Monitoring/telemetry Working Group

ggainey · May 22, 2023, 2:57pm

Hey folks!

The Pulp team has been doing some thinking around what improvements Pulp needs to make it more administrator-friendly. One of our gaps there is observability - how to know what’s going on inside Pulp, from outside Pulp.

At our Virtual PulpCon this year, Daniel Alley did an overview on observability and OpenTelemetry.[0][1] We got some great feedback/interest in adding this to Pulp. To that end, we’re starting up an “OpenTelemetry and Pulp” working group.

This is a call for interest/participation - if you’d like to be involved in helping us work on the right way to add OT, and prioritize the first monitoring probes we add, please respond to this thread.
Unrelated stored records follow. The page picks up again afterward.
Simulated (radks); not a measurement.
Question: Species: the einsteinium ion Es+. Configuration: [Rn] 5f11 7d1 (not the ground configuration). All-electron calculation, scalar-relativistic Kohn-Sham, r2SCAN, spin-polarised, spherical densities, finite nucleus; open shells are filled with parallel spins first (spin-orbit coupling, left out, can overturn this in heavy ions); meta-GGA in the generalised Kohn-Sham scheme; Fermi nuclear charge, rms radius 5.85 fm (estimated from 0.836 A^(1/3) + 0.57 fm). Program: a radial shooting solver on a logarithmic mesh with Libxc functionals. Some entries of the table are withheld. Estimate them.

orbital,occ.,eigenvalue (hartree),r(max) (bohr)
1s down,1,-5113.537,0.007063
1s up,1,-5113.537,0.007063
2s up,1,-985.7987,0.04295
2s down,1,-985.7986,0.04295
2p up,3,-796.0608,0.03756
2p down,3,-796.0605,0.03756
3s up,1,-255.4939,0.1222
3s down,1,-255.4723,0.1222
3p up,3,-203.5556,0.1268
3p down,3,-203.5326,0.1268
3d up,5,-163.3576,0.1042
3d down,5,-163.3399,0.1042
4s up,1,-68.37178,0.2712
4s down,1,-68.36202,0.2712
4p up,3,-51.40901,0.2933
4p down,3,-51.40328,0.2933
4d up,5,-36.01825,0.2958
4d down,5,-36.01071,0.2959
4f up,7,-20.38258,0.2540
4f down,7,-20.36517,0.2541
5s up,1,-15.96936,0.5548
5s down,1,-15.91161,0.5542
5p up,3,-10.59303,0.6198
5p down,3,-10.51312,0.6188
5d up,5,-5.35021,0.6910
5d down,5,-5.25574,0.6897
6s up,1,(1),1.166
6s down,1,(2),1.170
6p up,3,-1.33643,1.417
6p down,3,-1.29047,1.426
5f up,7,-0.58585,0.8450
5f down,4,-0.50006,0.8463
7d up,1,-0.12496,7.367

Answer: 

I have scheduled a 30-min organizational meeting for 6-DEC, 1000 EST/1500 UTC/1600 CET. We can hammer out how often/long to meet and what an initial POC might look like.

We’re especially interested in contributions from folk who are running Pulp for real-world workloads. What would you like to see on an admin’s dashboard? Let us know!

Thanks!

[0] Observability and the OpenTelemetry Project, video, PulpCon 2022
[1] Observability and the OpenTelemetry Project, slides, PulpCon2022

wibbit · November 18, 2022, 8:20am

Morning Grant

Please include me.

woolsgrs · November 21, 2022, 11:49am

Hi would like to be included here, we currently running a large scale deployment on Pulp 2 and now in the process of rolling out Pulp 3 in and hybrid Cloud/On-Prem setup.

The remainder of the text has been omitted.